The 10 Best Educational Toys
This wiki has been updated 25 times since it was first published in May of 2015. If you can make learning fun, you'll provide your kids with a huge boost in school — and that love of knowledge will also serve them well once they're in college and beyond. To help give your child a head start we've collated an eclectic assortment of entertaining and brain-enhancing educational toys, ranked here by their durability, versatility, potential for fun, and replay value. When users buy our independently chosen editorial recommendations, we may earn commissions to help fund the Wiki. If you'd like to contribute your own research to the Wiki, please get started by reviewing this introductory video.
April 15, 2020:
Educational toys are going to vary widely based on the age for which you're shopping. We tried to cultivate a list that could cover any child who's headed out of the toddler years up through to preteens and tweens, as we've already got a list dedicated to educational toys for toddlers. We also wanted to make sure there was diversity beyond just the STEM fields here, as other important educational opportunities can get lost in all the science and coding. to that end, we have models like the Best Learning Music Clock, which has the ability to help kids develop a knowledge and sense of time as we know it, and even to ask philosophical questions about now and later, cause and effect. Of course, with things like the Kano Computer Kit and the Wonder Workshop Dash Robot, we've got the STEM fields covered, too.

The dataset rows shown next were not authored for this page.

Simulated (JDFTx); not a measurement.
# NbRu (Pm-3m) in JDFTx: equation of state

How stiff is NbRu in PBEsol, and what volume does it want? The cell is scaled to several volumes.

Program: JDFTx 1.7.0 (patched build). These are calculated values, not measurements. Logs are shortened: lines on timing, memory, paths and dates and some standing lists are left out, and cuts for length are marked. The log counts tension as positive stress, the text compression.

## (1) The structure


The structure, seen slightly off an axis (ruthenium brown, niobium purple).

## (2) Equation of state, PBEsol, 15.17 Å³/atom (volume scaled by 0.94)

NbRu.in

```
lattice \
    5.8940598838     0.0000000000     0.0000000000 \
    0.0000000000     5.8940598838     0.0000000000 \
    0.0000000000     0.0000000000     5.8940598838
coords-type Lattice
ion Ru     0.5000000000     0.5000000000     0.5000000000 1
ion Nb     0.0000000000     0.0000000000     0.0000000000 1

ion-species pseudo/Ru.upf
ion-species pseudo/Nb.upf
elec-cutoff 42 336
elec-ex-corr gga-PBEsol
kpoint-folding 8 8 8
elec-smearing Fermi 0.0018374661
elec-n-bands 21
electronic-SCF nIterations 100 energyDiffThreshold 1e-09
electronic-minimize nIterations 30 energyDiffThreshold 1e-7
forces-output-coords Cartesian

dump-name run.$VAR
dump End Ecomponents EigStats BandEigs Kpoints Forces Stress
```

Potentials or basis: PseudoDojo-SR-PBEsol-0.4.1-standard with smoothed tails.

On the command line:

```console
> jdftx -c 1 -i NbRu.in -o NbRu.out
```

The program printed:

If you want to get away from the largely plastic construction and short life spans of many modern toys in general, we also included a number of options in our special honors section that should prove to be more durable and less hazardous in their materials. There are classic and simple toys made mostly of wood from a pair of our included sites, as well as an anatomical study that's the next best thing to a good old game of Operation.
Maisonette Janod Bodymagnet This anatomical puzzle reveals the various layers of the human body, from the epidermis down to the bones. It comes with a variety of cards kids can use as a reference when assembling it, and each bears labels to notable body parts. It is anatomically correct, however, so it might no be suitable for immature kids or parents. maisonette.com
Oompa Organics While you might have to sift around a bit to find the items that are meant to educate kids, this company offers pieces made from fine organic wood and other simple materials that won't leave you feeling guilty about contributing to a society of disposables. They're divided up into categories by age, and most are well made enough to pass down to future siblings, as well. oompa.com
Monti Kids If you like the philosophy behind a Montessori education, but either don't have access to such a school or want to supplement your child's learning there, this program offers a subscription box that arrives with a new set of challenging and thought-provoking playthings every three months. It's a pricey offering, but the quality is undeniable. montikids.com
What Exactly Are Educational Toys?
One should avoid curriculum-based educational toys where the marketing terminology is vague on what knowledge will be gained.
While many toys offer some incidental educational value, only toys designed with a specific educational goal in mind should be considered an educational toy. Educational toys are available for children of nearly any age. Some argue that any toy which a child can interact with and teaches them something about the world is an educational toy, but by this definition even a stick or a rock could be considered an educational toy, hence most consider it too broad.
A truly educational toy should promote some type of emotional, intellectual or physical development while being fun and entertaining for the child. Some may be used to teach a child about a specific subject or skill, while others provide all around cognitive developmental value.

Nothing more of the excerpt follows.